RGB vs. CMYK Tutorial

Hello there,

After reading the CMYK vs. RGB thread, I thought it might be nice to give a few details. I started out doing web pages, and everything that I worked on was digital. However, I eventually needed to print work, and then even more eventually, I was hired as the lead designer for a mid-sized magazine, and those things meant that I needed to learn once and for all the definitve facts about CMYK and RGB.

RGB (Red, Green, Blue), is a color system that is designed for screens, and is in fact based on light. For that reason, it cannot be used to print, and if you print a document that is using the RGB color space, your printer will convert it for you. Think, for a moment, what would happen if you took three buckets of ink, one red, one green, and one blue, and dumped them on your kitchen floor. You would not, I promise, get a white puddle. It would be a disaster. However, if you combine those colors on your screen, (255 of RGB) you do get white. Why? Because RGB deals with light.

CMYK (Cyan, Magenta, Yellow, Black) is based off of ink. It is backed by a variety of color systems, the one most used here in the states of course being the Pantone system. If you get a Pantone book, you can flip through and find the right color, and then take the CMYK value from there. CMYK, unlike RGB, is indeed based in the real world. If your kitchen floor is currently white, and you want it to stay that way, you don’t put anything on it. Lets take those three buckets again, but this time, we’ll put Cyan in one, Magenta in another, and Yellow in the third. Dump those on your kitchen floor and you will not get black, you’ll get a horrid greyish mess. Take a fourth bucket full of black ink and mix it in, and you will indeed get black. You could have just dumped the black there in the first place though. (We might discuss ‘rich’ blacks later.)

You can see that in some ways, RGB and CMYK are almost opposite. RGB, the less you have of each color, the darker it is. The exact opposite is true with CMYK - the less you have the lighter it is.
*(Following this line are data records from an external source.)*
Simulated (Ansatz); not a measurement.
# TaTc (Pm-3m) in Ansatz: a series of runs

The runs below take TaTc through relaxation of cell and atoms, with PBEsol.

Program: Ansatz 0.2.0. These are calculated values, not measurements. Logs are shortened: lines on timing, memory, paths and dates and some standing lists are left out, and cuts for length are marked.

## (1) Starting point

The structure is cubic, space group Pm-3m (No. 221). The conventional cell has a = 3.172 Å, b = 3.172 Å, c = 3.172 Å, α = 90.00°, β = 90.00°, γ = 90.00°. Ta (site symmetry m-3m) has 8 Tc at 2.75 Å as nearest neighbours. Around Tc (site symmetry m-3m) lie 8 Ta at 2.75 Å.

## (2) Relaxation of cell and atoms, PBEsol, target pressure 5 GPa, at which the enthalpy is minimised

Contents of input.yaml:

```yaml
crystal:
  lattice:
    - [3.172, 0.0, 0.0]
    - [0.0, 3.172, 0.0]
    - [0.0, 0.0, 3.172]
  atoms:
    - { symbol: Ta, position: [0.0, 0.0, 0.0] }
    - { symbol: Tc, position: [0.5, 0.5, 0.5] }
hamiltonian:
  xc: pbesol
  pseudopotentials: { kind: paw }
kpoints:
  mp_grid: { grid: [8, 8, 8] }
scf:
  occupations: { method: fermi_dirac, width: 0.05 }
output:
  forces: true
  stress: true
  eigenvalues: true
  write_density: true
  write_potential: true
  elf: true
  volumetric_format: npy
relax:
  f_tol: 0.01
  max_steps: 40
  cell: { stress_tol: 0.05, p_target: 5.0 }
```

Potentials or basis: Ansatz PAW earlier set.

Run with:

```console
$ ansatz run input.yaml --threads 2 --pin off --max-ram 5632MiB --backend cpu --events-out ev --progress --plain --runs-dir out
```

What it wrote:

When you create artwork that you intend to print, the choice is yours as to whether you use CMYK or RGB. For things like pictures, text, and solid elements (boxes, borders, etc) I always use CMYK. That said, if I was painting a digital picture, I would use the RGB color space because it is friendlier to work with, in my opinion, and the conversion process is ultimately fairly painless. Just make sure that you convert it before you send it to your printer, and when I say printer, I mean the guy who works for the firm with the presses, not the box sitting next to you.

To return briefly to ‘rich’ blacks, if you try to do a black and your solution is to simply put a value of 100% black (K) it may or may not print as a rich, pure, dark black. You should consider using a vlaule of 30/30/30/100 to get the kind of black that you’re looking for.

If you have any questions, please feel free to ask.